Virginia’s Money Transmission Modernization Act implementation, enacted through HB 1942 as 2025 Virginia Acts Chapter 214, creates a new Chapter 19.1 money-transmitter framework for the Commonwealth. As of June 9, 2026, the law is enacted but not yet operative; the codified provisions state that Chapter 19.1 is effective July 1, 2026. The crypto-specific point is narrow but important: the statute defines “virtual currency,” while also stating that “money” does not include virtual currency.
Virginia virtual currency treatment
Chapter 19.1 defines virtual currency as a digital representation of value used as a medium of exchange, unit of account, or store of value, and not money, whether or not denominated in money. The same definition excludes certain merchant rewards value and game-platform value. Separately, the definition of money covers a medium of exchange authorized or adopted by the United States or a foreign government, but expressly excludes virtual currency.
That drafting means this profile should not describe HB 1942 as a stand-alone virtual-currency licensing regime. The statute modernizes Virginia’s money-transmitter law and creates definitions relevant to digital assets, but it does not appear to adopt the optional virtual-currency article from the CSBS model law, which would have defined virtual-currency exchange and transfer activity more directly. Activities involving money, monetary value, payment instruments, stored value, authorized delegates, or other covered transmission functions may still require separate analysis under the statute and other state or federal law.
Core money-transmitter framework
The new chapter requires a person to hold a Virginia money-transmission license before engaging in the business of money transmission, or before advertising, soliciting, or holding itself out as providing money transmission, unless the person qualifies for an exemption or acts within the authorized-delegate structure. Money transmission includes selling or issuing payment instruments, selling or issuing stored value, and receiving money for transmission from a person located in Virginia.
- Licensing: applications are submitted in the form and medium prescribed by the State Corporation Commission, with information on business history, authorized delegates, other state licenses, key individuals, control persons, audited financial statements, and related disclosures.
- Multistate alignment: the Commission may use NMLS and multistate licensing processes to coordinate licensing, supervision, reporting, background checks, fee processing, and examinations.
- Regulatory administration: the Commission has authority to administer, interpret, and enforce Chapter 19.1 and to recover supervisory costs through proportionate fees.

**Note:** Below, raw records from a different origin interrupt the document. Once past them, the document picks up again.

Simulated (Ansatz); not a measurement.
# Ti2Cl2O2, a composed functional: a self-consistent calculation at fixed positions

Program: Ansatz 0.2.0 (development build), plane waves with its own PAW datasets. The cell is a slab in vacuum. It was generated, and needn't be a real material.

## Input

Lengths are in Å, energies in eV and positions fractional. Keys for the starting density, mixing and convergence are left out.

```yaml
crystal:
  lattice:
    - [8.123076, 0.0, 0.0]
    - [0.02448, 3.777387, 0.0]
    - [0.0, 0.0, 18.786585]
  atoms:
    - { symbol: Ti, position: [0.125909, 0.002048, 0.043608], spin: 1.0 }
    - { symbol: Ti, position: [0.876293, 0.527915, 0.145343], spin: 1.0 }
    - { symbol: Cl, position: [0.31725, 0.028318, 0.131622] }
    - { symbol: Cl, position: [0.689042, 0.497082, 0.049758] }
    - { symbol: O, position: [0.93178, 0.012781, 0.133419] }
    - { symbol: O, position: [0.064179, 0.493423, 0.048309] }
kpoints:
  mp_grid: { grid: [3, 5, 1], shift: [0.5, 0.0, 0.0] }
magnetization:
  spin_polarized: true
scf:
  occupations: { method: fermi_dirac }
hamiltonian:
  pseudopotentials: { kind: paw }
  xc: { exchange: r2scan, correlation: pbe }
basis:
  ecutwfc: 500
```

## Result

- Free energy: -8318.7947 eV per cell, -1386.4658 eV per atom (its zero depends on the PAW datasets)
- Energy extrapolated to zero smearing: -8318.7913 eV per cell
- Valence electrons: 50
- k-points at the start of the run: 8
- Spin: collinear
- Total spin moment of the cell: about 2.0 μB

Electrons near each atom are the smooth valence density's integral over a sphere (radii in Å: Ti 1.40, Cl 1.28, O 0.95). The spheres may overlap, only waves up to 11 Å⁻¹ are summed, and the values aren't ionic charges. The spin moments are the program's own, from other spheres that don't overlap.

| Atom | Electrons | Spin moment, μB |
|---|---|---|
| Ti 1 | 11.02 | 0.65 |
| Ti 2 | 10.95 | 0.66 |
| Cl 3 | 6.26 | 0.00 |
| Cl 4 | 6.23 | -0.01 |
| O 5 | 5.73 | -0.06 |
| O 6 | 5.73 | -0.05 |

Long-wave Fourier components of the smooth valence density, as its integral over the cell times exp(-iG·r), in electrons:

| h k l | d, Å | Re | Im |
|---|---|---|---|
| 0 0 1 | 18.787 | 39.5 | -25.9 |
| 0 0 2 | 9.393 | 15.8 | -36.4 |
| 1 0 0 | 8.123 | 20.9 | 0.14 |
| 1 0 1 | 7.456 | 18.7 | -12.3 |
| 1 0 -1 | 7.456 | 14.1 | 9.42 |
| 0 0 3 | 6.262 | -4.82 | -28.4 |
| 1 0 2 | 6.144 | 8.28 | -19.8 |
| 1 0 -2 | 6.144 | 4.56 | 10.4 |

Prudential standards and consumer protection
HB 1942 adds model-law-style prudential standards for licensed money transmitters. A licensee must maintain tangible net worth based on total assets, beginning with the greater of $100,000 or three percent of total assets for licensees with total assets not greater than $100 million. The surety-bond section requires a bond or approved deposit, with the minimum generally tied to 100 percent of average daily money-transmission liability in Virginia, subject to statutory floor and cap amounts.
The permissible-investments framework requires licensees to maintain investments with a market value at least equal to aggregate outstanding money-transmission obligations in all states. In insolvency or similar proceedings, permissible investments are deemed held in trust for purchasers and holders of outstanding obligations. This trust treatment is one of the law’s principal customer-protection mechanisms, although it does not itself resolve how any specific virtual-currency business model should be classified.
Authorized delegates, supervision and enforcement
The statute requires written contracts, policies, risk-based background investigations, and supervision for authorized delegates. Authorized delegates must hold money net of fees in trust for the licensee and may not use subdelegates. The Commission may examine licensees and authorized delegates, coordinate with other regulators, require records, and issue cease-and-desist orders for violations or unsafe and unsound practices.
The delayed effective date gives regulated parties and the Commission time to transition from the existing Chapter 19 framework to Chapter 19.1. For CryptoSlate taxonomy purposes, this profile is best treated as an enacted Virginia act with a future effective date, focused on licensing and payments rather than a comprehensive digital-asset licensing law.